I don't suffer from the illusion - the delusion - that anyone at Walmart or Amazon spends much time mapping value streams or "looking at the time line, from the moment the customer gives us an order to the point when we collect the cash and ... reducing that time line by eliminating the non-value adding wastes." But the result is the same as if Amazon were - maybe just blind sows finding the inevitable acorn, but more likely a collective blinding flash of the obvious. Regardless, Walmart is finding that Amazon is starting to eat their figurative lunch. The real competition is not the other bricks and mortar guys - Target, Sears, Kmart - but the guys who sell the same stuff without bricks and mortar at all.

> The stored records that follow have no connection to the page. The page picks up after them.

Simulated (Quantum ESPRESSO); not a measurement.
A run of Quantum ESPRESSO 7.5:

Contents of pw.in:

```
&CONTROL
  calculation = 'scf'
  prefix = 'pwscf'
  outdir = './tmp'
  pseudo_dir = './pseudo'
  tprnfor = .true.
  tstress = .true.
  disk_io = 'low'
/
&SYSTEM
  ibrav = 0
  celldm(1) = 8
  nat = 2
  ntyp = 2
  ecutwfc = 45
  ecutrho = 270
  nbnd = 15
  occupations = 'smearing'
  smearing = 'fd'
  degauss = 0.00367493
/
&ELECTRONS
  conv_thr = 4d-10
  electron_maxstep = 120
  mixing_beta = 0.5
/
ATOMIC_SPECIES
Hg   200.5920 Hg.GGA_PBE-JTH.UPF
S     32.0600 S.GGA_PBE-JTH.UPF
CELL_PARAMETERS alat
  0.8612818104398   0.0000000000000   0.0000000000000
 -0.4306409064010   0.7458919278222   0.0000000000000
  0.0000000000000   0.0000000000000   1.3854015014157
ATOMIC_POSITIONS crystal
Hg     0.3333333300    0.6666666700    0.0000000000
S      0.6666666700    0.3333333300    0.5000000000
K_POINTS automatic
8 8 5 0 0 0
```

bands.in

We are a week shy of the six year anniversary of our pointing out the absurdity of the government productivity data that has served as the rationalization for looking the other way while American manufacturing slipped and slid steadily down the drain. While the 'experts' still struggle with the harsh reality of narrowly defined manufacturing productivity, they (and many, many others) are missing the dawning of a huge productivity boom that is only apparent to those who can, as Dan Jones and Jim Womack put it, "See the Whole".
Whether it is the Dollar Shave Club, the demise of Borders and Blockbuster,the disappearance of record and CD stores, it is all the same - a huge boon to productivity. Same - often superior - customer value, but without busloads of material handlers, retail sales clerks, bosses to ride herd on the handlers and retail folks, and extend it further - people to build and take care of all of the brick and mortar shrines to non-value adding waste. The rapidly dawning productivity explosion is not happening so much among the value adding people within the narrow confines of factories, but in the broader supply chains - but you have to "see the whole" to notice it.
To be sure, paper mills and CD facories are rapidly falling by the wayside, as well as packaging plants and people - but looming the sea change is much more in the service sector folks who pile cost onto factory output without increasing the value of it.
For management this means putting down "Learning to See" and picking up "Seeing the Whole". You can optimize the factory all day long, but if an Amazon or Dollar Shave Club comes along and renders the entire supply chain in which the factory operates obsolete you will find you have been improving value streams to nowhere. On the positive side, it means fantastic opportunity for those wise enough to see logistics, marketing, retailing, warehousing and the rest for the non-value adding waste it is.
If you are making and selling something for $5 while the final customer is paying $20 for it way down the chain, you need to get out of the rut of believing that whatever is so severely trashing the value propositon of your product is 'necessary' or somehow an inescapable reality in your business. If you don't, someone else will.